Elan was fined $15 million.
In the IBM case, the SEC alleged that IBM made materially misleading statements in a chart concerning the impact of the company's decision to expense employee stock options.
The misleading chart caused analysts to lower their earnings per share (EPS) estimates for the company.
Scott Friestad, the SEC’s associate director of enforcement, said the facts of the IBM case “are particularly troubling because the disclosure decision was driven, in part, by management's perception of how the news would be interpreted by analysts.”
He called IBM’s actions “not inadvertent.”
When asked why then the company was not fined, Friestad said he could not comment on charging decisions.
When asked whether the new SEC rule stripping the enforcement staff of its decision-making authority over corporations had played a part in zeroing out IBM’s fine, Friestad said it did not.
IBM’s attorney, Elizabeth Grayer, a partner at Cravath, Swaine & Moore, did not return calls seeking comment.
The SEC found that IBM provided the misleading information during an April 5, 2005 conference call with analysts.
The call was simultaneously webcast, and a transcript and the accompanying exhibits were filed with the Commission in a Form 8-K.
During the call, IBM announced that beginning in 1Q05 it would report stock options as an expense in its financial statements and advised analysts to adjust their earnings models to account for the change.

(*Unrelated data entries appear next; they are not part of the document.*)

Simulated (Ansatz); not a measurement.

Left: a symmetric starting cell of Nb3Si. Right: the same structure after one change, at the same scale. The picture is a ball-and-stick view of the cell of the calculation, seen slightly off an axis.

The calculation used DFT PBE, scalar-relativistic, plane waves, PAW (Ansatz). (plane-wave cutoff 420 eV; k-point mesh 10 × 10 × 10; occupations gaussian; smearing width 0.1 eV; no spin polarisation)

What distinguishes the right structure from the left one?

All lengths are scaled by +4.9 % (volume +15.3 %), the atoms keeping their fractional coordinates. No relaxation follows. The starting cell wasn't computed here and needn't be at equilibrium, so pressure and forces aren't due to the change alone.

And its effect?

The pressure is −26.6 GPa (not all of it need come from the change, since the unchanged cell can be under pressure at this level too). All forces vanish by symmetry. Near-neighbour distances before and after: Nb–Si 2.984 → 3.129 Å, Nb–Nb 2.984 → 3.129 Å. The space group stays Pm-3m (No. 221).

At the time, IBM expected that its stock options expense for 1Q05 would have a $0.10 impact on first quarter EPS results and estimated a $0.39 impact on FY05 EPS results.
However, IBM did not disclose this information.
Instead, IBM included a misleading chart in its presentation which, to many analysts, conveyed that the EPS impact of IBM's stock options expense would be $0.14 for 1Q05 and $0.55 for FY05.
After IBM's April 5 announcement, the majority of analysts reduced their EPS estimates by these amounts.
The SEC investigation found that IBM did not disclose its expected stock options expense because it was concerned that analysts would add back to their EPS estimates any year-to-year reduction in the options expense instead of using the reduction to off-set an unrelated, previously-announced increased pension expense.
SEC officials said IBM management wanted to avoid this outcome because it would have increased the expected growth rate that analysts had set for IBM, which would have been difficult for the company to achieve because of the year-to-year increase in pension expense.
The SEC found that IBM violated federal securities laws.
IBM consented to an order which requires the company to cease and desist from committing further violations.